It’s possible, even probable, that if you’re reading this article, you either know how to program a robot or could figure it out if you really put your mind to it. But for the rest (indeed for most people), programming is not necessarily a skill that they have at their fingertips. And even if you’re comfortable with writing code in general, writing code that gets a very complicated and expensive robot to do exactly what you want it to do is (to put it mildly) not easy.
The way robots are supposed to work (if we believe every science fictions show ever, which we do) is that they can listen to you yell at them, understand what you’re on about, and then follow the instructions that they’ve been given just as well as a human can. “As well as a human can” means understanding abstract concepts and making inferences when necessary, which is something that robots, as a rule, are absolutely terrible at.
Robots like to have detailed instructions about everything: if you want a scoop of ice cream, they need to know what ice cream is, where it is, how to open it, what to scoop it out with, how to grip the scoop, how to perform the scooping action, how to verify that the scoop was successful, how to get the ice cream from the scoop into a–oh wait, we forgot about the bowl, the robot has to have all the bowl stuff figured out in advance.
And there’s the problem: “get me a scoop of ice cream” is actually an incredibly complicated chain of actions that need to be executed in just the right way, and no human has the patience to spell it all out like a robot would want.
Cornell is trying to fix this problem by teaching robots to interpret natural language instructions, even casual ones, so that a PR2 can bring you some fancy ice cream.
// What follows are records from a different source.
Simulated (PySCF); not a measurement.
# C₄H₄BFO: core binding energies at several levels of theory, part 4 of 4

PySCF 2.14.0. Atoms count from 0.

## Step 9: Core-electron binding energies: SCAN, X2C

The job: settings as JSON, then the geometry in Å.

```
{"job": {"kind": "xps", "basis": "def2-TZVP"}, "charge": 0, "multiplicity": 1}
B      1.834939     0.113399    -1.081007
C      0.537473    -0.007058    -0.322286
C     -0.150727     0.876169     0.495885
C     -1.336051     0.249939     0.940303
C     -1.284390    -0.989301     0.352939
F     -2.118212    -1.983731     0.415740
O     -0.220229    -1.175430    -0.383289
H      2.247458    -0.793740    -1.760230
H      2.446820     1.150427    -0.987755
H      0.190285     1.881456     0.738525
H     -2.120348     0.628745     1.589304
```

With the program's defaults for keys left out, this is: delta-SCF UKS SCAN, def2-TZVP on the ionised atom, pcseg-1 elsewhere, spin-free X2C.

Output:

Most robots would panic given instructions that vague, but the special sauce that Ashutosh Saxena’s Robot Learning Lab has developed enables the PR2 to make logical inferences about missing steps or poor instructions. From the press release:
_Saxena's robot, equipped with a 3-D camera, scans its environment and identifies the objects in it, using computer vision software previously developed in Saxena's lab. The robot has been trained to associate objects with their capabilities: A pan can be poured into or poured from; stoves can have other objects set on them, and can heat things. So the robot can identify the pan, locate the water faucet and stove and incorporate that information into its procedure. If you tell it to "heat water" it can use the stove or the microwave, depending on which is available. And it can carry out the same actions tomorrow if you've moved the pan, or even moved the robot to a different kitchen._ _Other workers have attacked these problems by giving a robot a set of templates for common actions and chewing up sentences one word at a time. Saxena's research group uses techniques computer scientists call "machine learning" to train the robot's computer brain to associate entire commands with flexibly defined actions. The computer is fed animated video simulations of the action –- created by humans in a process similar to playing a video game – accompanied by recorded voice commands from several different speakers._ _The computer stores the combination of many similar commands as a flexible pattern that can match many variations, so when it hears "Take the pot to the stove," "Carry the pot to the stove," "Put the pot on the stove," "Go to the stove and heat the pot" and so on, it calculates the probability of a match with what it has heard before, and if the probability is high enough, it declares a match. A similarly fuzzy version of the video simulation supplies a plan for the action: Wherever the sink and the stove are, the path can be matched to the recorded action of carrying the pot of water from one to the other._
With variations in the environment and command structure, the PR2 was able to make ice cream and ramen that didn’t suck about 64 percent of the time, which is “ three to four times better than previous methods.” So, not bad, and it’ll improve as the robot gains more experience, which one can help it do through a crowdsourced simulation game.
Capabilities like this are absolutely necessary for home robots that are usable by people who have no idea how to use a robot, but there’s another layer here that’s arguably just as complicated. The robot can understand relatively abstract (in a programming sense) commands like “add ice cream to a bowl,” but even if the robot knows to go find a bowl and some ice cream, it also needs to know what a “bowl” and “ice cream” are in the first place (as well as what “add” means in terms of size). This is especially tricky if the robot is entering an environment where it’s never been before, or if you buy some crazy gourmet ice cream that doesn’t come in a gallon-sized bucket.
Solving these problems isn’t the point of this research, of course, but it’s worth considering the steps that are necessary for end-to-end user-friendly in-home ice cream service by a $400,000 robot. And there are many ways in which these problems can be solved: using natural spoken language interfaces for the initial training of a robot is one option, where you’d show it a bowl and say, “hey robot, this is a bowl for ice cream, got it?” Another option is to use the cloud to access a database of bowls, and/or semantic mapping to perform a search for bowl-like objects.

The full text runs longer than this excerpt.